Military trial for US citizen?

When President Bush authorized the use of military tribunals last fall to bring suspected terrorists to justice, he emphasized that such harsh tactics would not be used against US citizens.

This week, that distinction may have been lost in the administration's apparent zeal to safeguard the nation from what once were unthinkable acts of terror.

Both the laws of war and a 1942 Supreme Court precedent "establish that the military may detain a United States citizen who has joined the enemy and has entered our country to carry out hostile acts," Attorney General John Ashcroft says.

But the indefinite detention of Jose Padilla, the suspected "dirty bomb" conspirator, who is a US citizen and has also gone by the name Abdullah al-Muhajir, raises constitutional questions that some experts say could undermine, rather than bolster, the administration's legal war on terrorism.

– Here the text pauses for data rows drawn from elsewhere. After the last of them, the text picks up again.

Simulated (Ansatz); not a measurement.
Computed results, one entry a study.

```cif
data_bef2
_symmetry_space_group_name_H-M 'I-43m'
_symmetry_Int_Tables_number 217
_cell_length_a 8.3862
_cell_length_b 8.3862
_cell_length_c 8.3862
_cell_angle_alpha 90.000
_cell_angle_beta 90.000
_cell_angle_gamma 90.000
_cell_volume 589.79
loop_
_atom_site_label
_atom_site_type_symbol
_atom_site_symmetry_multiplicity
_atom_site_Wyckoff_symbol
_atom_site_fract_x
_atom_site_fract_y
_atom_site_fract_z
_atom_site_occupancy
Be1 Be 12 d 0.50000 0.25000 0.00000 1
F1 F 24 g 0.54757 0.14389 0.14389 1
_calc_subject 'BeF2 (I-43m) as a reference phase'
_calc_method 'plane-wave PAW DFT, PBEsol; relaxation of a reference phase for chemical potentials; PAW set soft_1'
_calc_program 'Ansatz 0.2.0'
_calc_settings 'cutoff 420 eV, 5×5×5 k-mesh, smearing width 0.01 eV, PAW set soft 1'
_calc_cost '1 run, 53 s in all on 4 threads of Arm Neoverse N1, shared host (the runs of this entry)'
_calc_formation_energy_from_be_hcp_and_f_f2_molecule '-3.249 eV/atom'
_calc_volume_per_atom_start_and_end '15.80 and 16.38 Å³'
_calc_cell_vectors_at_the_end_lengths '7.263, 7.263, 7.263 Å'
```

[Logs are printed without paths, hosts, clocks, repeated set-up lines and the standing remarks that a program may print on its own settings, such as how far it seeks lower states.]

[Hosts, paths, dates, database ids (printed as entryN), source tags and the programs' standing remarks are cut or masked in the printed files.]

Chief among the constitutional questions: Who decides who qualifies as "an enemy combatant"? What level of belligerence is necessary to trigger "enemy combatant" status? Would speaking in support of Al Qaeda and critically of the Bush administration in a monitored telephone call, for instance, render a US citizen vulnerable to summary arrest and indefinite detention?

What about financial contributions to an Islamic charity suspected by the administration of being an Al Qaeda front?

"The president is asserting the power to take people into custody on US soil outside the judicial process," says Tim Lynch, director of the project on criminal justice at the Cato Institute in Washington. "We have a Fourth Amendment, and the president seems to be saying he can set that aside and take into custody anybody he or the FBI thinks are involved in terrorism."

Administration officials and supporters maintain that the US is at war with a group of terrorists who are intent on killing as many Americans as possible. Tough measures are necessary to detect and prevent future attacks, they say.

Others counter that the president's powers as commander in chief may be broad, but they are not without limit under the Constitution. Some critics warn that the administration may jeopardize future terrorist trials through what they see as heavy-handed tactics now being employed by US authorities.

If federal appeals courts – and eventually the US Supreme Court – exert jurisdiction over terror suspects and take a different view of the constitutional requirements in such cases, the resulting decisions could force the dismissal of charges and the quashing of potential evidence and testimony, experts say.

At least one other suspected Al Qaeda supporter who is a US citizen is being held indefinitely, without formal charges. Yasser Esam Hamdi is in a Navy brig in Norfolk, Va. He is seeking access to legal counsel, a move the administration opposes.

"They are trying to carve out some kind of quasi-legal status, not giving [US citizens who are suspected Al Qaeda supporters] the benefit of the US Constitution," says Francis Boyle, an international law professor at the University of Illinois College of Law at Champaign. He says the Padilla case sets up an unusual situation in which Zacarias Moussaoui, a foreign national standing trial in federal court in Alexandria, Va., for alleged involvement in the Sept. 11 attacks, is being accorded the full protections of the US Constitution, while Mr. Padilla, a US citizen, is stripped of many of his constitutional rights.

"The United States has a legal system of which we are proud, but it has resulted in horrible miscarriages of justice in the past," says Alfred Rubin, an international law professor at the Fletcher School of Law and Diplomacy at Tufts University in Medford, Mass. "I don't know what the authority is for the federal government to hold anybody without trial."

The 1942 Supreme Court precedent cited by the administration relates to the case of eight Nazi saboteurs who were tried and convicted by a secret military commission convened in Washington. Six of the saboteurs, including a US citizen of German heritage, were executed.

The Supreme Court upheld the trial and executions, establishing the precedent on which the Bush administration relies.

But not everyone is convinced that the case, called Ex Parte Quirin, stands on firm judicial ground. A Congressional Research Service analysis of the Quirin decision completed in late March quoted two of the justices who participated in the case as expressing reservations about the court's actions.

Justice Felix Frankfurter wrote in 1953 that "the Quirin experience was not a happy precedent." And Justice William Douglas in a 1962 interview said: "The experience with Ex Parte Quirin indicated, I think, to all of us that it is extremely undesirable to announce a decision on the merits without an opinion accompanying it. Because once the search for the grounds, the examination of the grounds that had been advanced is made, sometimes those grounds crumble."